Tel: +1 206 781-0915

Fax:: +1 206 781-0915

e-mail: dicknels@email.msn.com

Summary

This paper outlines a new approach to metropolitan region transport planning and to regional transport policy and investment decisions that supports the goal of sustainable transport. The method has been designed to assist planners in developing least-cost strategies to address congestion and declining air quality, the most critical transport-related problems in many metropolitan areas in the U.S.A. However, it could be adapted to meet the different needs of other metropolitan regions. The method is both practical and systematic, relying on a new sketch planning model to calculate costs and benefits. It is termed an integrated approach because it puts demand-side and efficiency alternatives on the table for consideration along with traditional supply-side alternatives. A preliminary real-world application of the method has been made in the central Puget Sound region of Washington State, and a strategy for cost-effective transport investments in the region has been recommended. That strategy is referred to in this paper for purposes of example.

Need for a New Regional Planning Method

Metropolitan regions in the U.S.A. facing the difficult problems of ever-increasing traffic and transport-related environmental impacts usually opt for more system capacity. Although additional capacity, especially if not complemented by other actions, will not stem the steep growth of auto trips, expensive investments in roadway lane-miles and rail transit systems continue apace. For elected officials and planners who must respond to frustrated drivers, the traditional build option provides a familiar and tangible answer if not a solution. Even then, the decision of what to build is not an easy one.

Vigorous arguments typically break out between transit advocates and highway supporters. Decision makers tend to mediate the dispute by appeasing both sides with a division of the available resources. Complicating matters further is the regional political environment with its demands that resources be distributed geographically in proportion to tax revenues collected in local jurisdictions.

Some students of the regional transport planning process doubt that it can be improved. Professor Martin Wachs succinctly summarized the dilemma: "...transport policy making is primarily a political exercise, and ... analytical approaches by technical experts are invariably less influential than the pull and tug of influential interest groups".[1]

Political and other subjective factors will not be eliminated from transport decision making. Nor should they be, since the complexity of the problem and the numerous and diverse stakeholders will inherently involve judgment and compromise. The challenge is to strike a better balance between the political and analytical dimensions.

Any improvement will be difficult until new methods and analytical tools are employed. Old methods, such as cost-benefit analysis and multi-varient analysis have not been successful.

Even the new method such as called for in the Intermodal Surface Transportation Efficiency Act, the major investment study (MIS), appears problematic. When analysis turns up evidence that none of the build alternatives will effectively reduce the growth of auto trips, decision makers are not deterred from their quest for added capacity. The governmental process is invariably a long one, and too much political capital has been expended to change direction.

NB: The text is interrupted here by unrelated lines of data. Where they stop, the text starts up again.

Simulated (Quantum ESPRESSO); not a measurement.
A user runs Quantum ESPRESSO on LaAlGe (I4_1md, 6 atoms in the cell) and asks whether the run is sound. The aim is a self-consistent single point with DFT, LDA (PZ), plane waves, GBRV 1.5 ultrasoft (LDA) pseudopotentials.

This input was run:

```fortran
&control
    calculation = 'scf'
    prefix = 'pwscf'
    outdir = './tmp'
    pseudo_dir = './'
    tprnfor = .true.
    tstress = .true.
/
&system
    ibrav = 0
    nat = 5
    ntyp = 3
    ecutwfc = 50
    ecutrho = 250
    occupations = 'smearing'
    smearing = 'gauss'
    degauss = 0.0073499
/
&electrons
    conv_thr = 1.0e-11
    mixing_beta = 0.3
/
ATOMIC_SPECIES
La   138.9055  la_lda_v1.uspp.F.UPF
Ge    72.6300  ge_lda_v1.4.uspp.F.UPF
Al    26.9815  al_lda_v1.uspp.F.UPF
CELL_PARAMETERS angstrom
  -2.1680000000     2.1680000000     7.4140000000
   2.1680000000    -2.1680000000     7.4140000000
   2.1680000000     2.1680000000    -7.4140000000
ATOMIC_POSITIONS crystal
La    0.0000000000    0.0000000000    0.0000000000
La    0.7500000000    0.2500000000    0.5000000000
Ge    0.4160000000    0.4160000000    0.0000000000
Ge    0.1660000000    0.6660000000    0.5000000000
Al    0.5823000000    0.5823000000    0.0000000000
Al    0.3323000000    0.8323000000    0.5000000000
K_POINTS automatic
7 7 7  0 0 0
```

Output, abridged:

A new method must meet two key criteria: 1) It must assess the non market as well as the market costs of the transport system and proposed improvements; and 2) It must be capable of searching broadly among all feasible alternatives, including non capital-intensive alternatives. The search must occur at the front end of the process, not after a decision has been made to compare a limited set of supply options and to postpone consideration of demand and efficiency options to a later time.

Sustainable Transport: Practical Definition and Achievable Goal

A practical definition of sustainable transport is needed to guide transport planning and transport policy and investment decisions at the metropolitan region level. This is the level at which most major transport decisions (in the U.S.A.) are made, and it is where the largest share of person and vehicle trips occurs and transport-related environmental impacts originate.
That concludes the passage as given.